Bending the Line to Breaking Point
What is a life lived without risk?
I find myself returning to this question more than I probably should, or perhaps exactly as much as I need to. What would it feel like to live between safe, straight lines — to stay inside the boundaries of the acceptable and the predictable, and never once bend the line to see how far it goes before it breaks? I genuinely don't know. I have never been able to find out because something in me has always reached for the bend before the thought was fully formed.

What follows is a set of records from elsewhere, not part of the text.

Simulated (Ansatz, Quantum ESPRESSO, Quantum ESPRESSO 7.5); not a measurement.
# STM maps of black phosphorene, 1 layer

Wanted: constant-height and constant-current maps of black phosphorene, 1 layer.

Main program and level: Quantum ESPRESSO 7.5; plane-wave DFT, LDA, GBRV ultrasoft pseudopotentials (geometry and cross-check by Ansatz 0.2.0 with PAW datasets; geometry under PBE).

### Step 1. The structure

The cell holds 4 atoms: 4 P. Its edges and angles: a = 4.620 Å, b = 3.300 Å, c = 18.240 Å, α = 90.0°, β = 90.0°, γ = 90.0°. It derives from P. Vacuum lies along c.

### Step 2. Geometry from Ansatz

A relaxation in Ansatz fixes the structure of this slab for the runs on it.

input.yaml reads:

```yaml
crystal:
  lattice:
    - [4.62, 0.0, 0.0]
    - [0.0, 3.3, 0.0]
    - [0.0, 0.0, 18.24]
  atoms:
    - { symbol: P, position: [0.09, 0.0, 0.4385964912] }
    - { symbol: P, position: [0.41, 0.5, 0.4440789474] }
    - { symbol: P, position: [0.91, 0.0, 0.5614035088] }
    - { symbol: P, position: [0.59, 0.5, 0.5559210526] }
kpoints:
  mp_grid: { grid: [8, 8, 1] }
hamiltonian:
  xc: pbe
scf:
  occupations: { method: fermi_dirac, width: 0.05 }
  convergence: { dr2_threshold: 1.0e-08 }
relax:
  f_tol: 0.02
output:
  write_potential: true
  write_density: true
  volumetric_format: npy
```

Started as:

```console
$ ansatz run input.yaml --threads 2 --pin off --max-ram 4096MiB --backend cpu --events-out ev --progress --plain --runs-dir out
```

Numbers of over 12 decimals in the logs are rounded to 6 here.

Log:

I wonder sometimes what the past would have looked like if I had chosen differently. How it might have turned out. But I suspect that thought is mostly passing curiosity rather than real longing — because the simple fact is that I would not be here, doing this, becoming whoever this is, if I didn't require the risk. The straight lines don't feel like safety to me. They feel like constraint. Like the acceptable everyday pressing in from both sides, slowly and politely, until there is no room left to breathe.
Or maybe I am wrong about all of it. Maybe that is exactly why others seem more easily happy — because they found something in the straight lines that I have always been too restless to look for. Perhaps the difference is imagination, or the particular lack of it that allows a person to be content with what is already there.
I don't have an answer. I'm not sure I want one.
As for the risk currently circling — do I take it, or let it pass? I will have to get back to you on that.
Today's training, meanwhile, offered its own smaller version of the same problem. A direction error discovered in the new form — nothing catastrophic, something that should be correctable tomorrow, but frustrating in the particular way that finishing a form facing entirely the wrong direction is always frustrating. You have done the work. You have moved through every step. And then you look up and find yourself pointing somewhere you didn't intend to be.
Perhaps that is why risk has been on my mind today. The body working out in movement what the mind is still turning over in thought.
Who knows. Who cares. It is time to kiss the day goodbye and look forward to righting the wrongs of today, tomorrow.